[9] She is a Research Advisor to the Better Start Literacy Approach programme and served on the advisory board of the National Language Foreign Resource Centre,[10] the University of Hawaiʻi at Mānoa from 2014 to 2017.
[13] The globalisation of education and the need for teachers to be trained in the use of information communications technology (ICT) to incorporate global themes into learning, became a research focus for Davis.
In 1999, she developed a set of principles for future teacher education that would use research to understand the role of ICT in increasing access to learning on a global scale and "stimulating rich contexts for critical reflection".
[17] Follow up papers to this research, co-authored by Davis, noted that the project had highlighted the need to "extend the cultural and theoretical perspectives beyond the historically dominant European cultures",[18] and that "while the project has also dispelled any naïve beliefs as to our ability to effect widespread change in our universities...[it had]... confirmed [the] belief that communication technologies, blended with faculty collaboration and limited student travel, [made] potent ingredients for the preparation of the next generation of leaders of educational technology".

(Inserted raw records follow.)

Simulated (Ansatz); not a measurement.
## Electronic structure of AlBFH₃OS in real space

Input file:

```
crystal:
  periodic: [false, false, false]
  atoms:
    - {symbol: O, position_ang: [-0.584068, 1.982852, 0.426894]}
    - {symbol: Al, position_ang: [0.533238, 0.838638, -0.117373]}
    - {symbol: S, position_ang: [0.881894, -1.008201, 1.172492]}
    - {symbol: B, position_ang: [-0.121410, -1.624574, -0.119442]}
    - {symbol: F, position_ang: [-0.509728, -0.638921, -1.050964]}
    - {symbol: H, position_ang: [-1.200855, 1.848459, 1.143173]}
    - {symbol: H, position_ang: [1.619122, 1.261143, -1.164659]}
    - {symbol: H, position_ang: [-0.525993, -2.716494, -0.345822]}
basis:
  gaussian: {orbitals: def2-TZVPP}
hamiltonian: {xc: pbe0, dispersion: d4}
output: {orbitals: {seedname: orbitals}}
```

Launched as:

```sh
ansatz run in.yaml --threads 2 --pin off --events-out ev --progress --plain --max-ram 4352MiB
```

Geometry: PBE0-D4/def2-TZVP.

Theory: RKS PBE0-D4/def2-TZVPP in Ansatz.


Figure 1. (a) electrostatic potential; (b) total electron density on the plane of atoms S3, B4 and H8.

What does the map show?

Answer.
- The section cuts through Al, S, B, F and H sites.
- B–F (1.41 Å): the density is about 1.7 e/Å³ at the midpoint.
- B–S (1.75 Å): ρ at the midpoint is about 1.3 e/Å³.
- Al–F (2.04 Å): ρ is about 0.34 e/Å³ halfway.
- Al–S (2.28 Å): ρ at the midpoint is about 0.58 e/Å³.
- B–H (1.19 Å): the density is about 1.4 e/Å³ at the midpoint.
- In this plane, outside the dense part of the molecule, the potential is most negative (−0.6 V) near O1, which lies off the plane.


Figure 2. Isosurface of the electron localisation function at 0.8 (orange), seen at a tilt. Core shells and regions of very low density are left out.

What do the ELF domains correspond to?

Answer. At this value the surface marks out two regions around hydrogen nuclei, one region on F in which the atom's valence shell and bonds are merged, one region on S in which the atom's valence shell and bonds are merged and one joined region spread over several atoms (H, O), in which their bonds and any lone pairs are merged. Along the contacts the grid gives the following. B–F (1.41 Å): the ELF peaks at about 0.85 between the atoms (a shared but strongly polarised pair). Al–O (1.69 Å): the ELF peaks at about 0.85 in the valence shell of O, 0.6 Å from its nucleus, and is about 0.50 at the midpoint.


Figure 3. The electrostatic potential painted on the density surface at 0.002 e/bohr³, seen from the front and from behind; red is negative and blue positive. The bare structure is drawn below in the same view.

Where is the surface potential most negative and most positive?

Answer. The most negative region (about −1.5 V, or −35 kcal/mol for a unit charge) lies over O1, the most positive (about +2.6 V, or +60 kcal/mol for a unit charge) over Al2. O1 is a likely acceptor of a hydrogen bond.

[19] In 2013, Davis was a Principal investigator along with Julie Mackey in collaborative research in a New Zealand school that explored what successful leaders did to integrate digital technologies and how teacher capability could be improved as a result.
[20] Davis's work began to focus on virtual learning and distance education, and after co-authoring an article noting research in the United States that had shown by 2005 almost one-third of US public schools had students involved in this type of learning,[21] she collaborated to produce a comprehensive analysis of this research that included clear definitions of the concepts and details of the educational teamwork in the US schools that was essential in making the programmes effective.
The paper for this case study set the context within initiatives by the New Zealand Ministry of Education, including laptops for teachers, the rollout of fast internet connectivity and the establishment of a national Virtual Learning Network involving clusters of schools.
[24] Following the 2010 Canterbury earthquake, an investigation by Davis revealed that the necessary virtual schooling in the area at the time had been a community success and recognised the value of engaging in twenty-first-century education in a fast-changing world.
She also supported the leadership of Professor Amina Chariana to bridge even more extensive divides in India and deploy e-learning to reach underserved children in many states.